After the Eagles crunched Cleveland and Chicago, it was easy to question the team’s qualifications as a contender, thanks to the fetid collection of “talent” provided by those two outfits. The 34-3 ass kicking of the Steelers was a much different story. Pittsburgh was 2-0, featured a real, live, NFL quarterback and has been among the AFC’s best dating back to the days of Mean Joe Greene and Terry Bradshaw.
Wunderkind Carson Wentz and his crew throttled the visitors, signaling the start of what is going to be one of the giddiest fortnights in recent memory around here. Giving this city two weeks to celebrate the win, dream of what may come and generally turn the hysteria up to levels that made last year’s visit from Pope Francis look like a random Tuesday morning Mass at Our Lady of Blessed Acceleration. Eagles fans will be more than happy to devote next Sunday to family time, various chores around the house and anything else that takes center stage during the bye week. They’ll paint the shed happily. Accompany the kids to their dance/piano/karate classes with broad smiles on their faces.
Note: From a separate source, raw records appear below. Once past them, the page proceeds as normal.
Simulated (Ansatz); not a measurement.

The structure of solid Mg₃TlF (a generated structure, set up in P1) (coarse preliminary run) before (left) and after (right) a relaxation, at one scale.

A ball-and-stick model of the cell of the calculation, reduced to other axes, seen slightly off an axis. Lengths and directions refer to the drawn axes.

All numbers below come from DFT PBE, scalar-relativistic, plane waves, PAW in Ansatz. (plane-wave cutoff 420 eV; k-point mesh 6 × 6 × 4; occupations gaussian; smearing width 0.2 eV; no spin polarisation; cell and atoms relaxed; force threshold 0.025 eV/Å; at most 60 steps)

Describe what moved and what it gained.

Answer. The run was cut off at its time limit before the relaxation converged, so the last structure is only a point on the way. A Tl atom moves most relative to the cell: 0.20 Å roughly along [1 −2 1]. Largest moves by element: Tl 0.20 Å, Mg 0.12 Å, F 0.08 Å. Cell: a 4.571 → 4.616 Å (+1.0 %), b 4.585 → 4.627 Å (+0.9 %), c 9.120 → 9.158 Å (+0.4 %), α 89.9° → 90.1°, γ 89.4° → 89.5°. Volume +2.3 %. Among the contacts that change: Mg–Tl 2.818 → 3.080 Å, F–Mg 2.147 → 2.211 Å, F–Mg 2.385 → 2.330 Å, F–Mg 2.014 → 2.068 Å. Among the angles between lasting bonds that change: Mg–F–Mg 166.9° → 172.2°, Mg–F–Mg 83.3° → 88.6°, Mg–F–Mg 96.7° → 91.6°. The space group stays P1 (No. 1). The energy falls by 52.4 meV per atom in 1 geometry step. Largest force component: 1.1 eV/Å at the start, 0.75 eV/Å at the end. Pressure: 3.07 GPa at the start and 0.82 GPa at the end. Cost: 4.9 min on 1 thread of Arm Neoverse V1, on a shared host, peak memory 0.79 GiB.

That’s what happens when your team is 3-0.
But the Birds themselves should be a little upset that no opponent is on the schedule Sunday. It’s never a good idea to interrupt a winning streak, and even though there are no doubt players on the team happy to get a respite from three-plus hours of collisions, pileups and athletic mayhem, it would be great to see the Eagles get a chance to eviscerate another poor victim next week, rather than spending 14 days risking a cooling of the team’s red-hot engines. After this bye, the Eagles will play 13 games in as many weeks, something that will stress the roster and make players spend countless hours soaking in ice baths and begging for relief.
The star of the show—on a day with plenty of front-line performers—is of course Wentz, the rookie QB who has shown more savvy and toughness in his first three games than Chicago’s Jay Cutler has demonstrated throughout his entire career. Wentz completed 74.2 percent of his passes against Pittsburgh and continued to look like someone who’s played in the NFL for 10 years, rather than three weeks. He’s in complete control of the offense at all times, isn’t spooked by pressure and is capable of making just about any throw. By the fourth quarter Sunday, it might’ve been fun to see how he would’ve done tossing it around lefthanded. The way he looks, Wentz could have probably completed half his attempts.
Meanwhile, coordinator Jim Schwartz has a defense that began the year with more question marks than the Riddler’s costume playing at remarkably high levels. Schwartz may not have been too successful as the Boss Man in Detroit—as if anyone can make that pile of nuclear waste into a successful unit—but he’s a top-flight defensive coach, as the Birds’ stifling efforts to date have proven.
It’s a damn shame the bye has come so early in the season, because this is no time to interrupt the Birds’ wild ride. So, it’s on to the list of chores and all that coveted family time. Eagles fans will approach it all with wide grins and anticipation of great things next month.
The bye comes at an inconvenient time, but if things continue the way they have, the Eagles might get another one, in January. During the first week of the playoffs.
EL HOMBRE SEZ: Anybody looking for some fascinating high school football action this week had better get to Malvern Prep Friday night—early. Defending Class AAA state champ Imhotep visits to take on the 3-1 Friars, who held Gilman School to a mere two first downs in a 21-0 whitewashing. The Panthers boast a 4-0 record and have outscored opponents 212-6 so far. This could be a classic.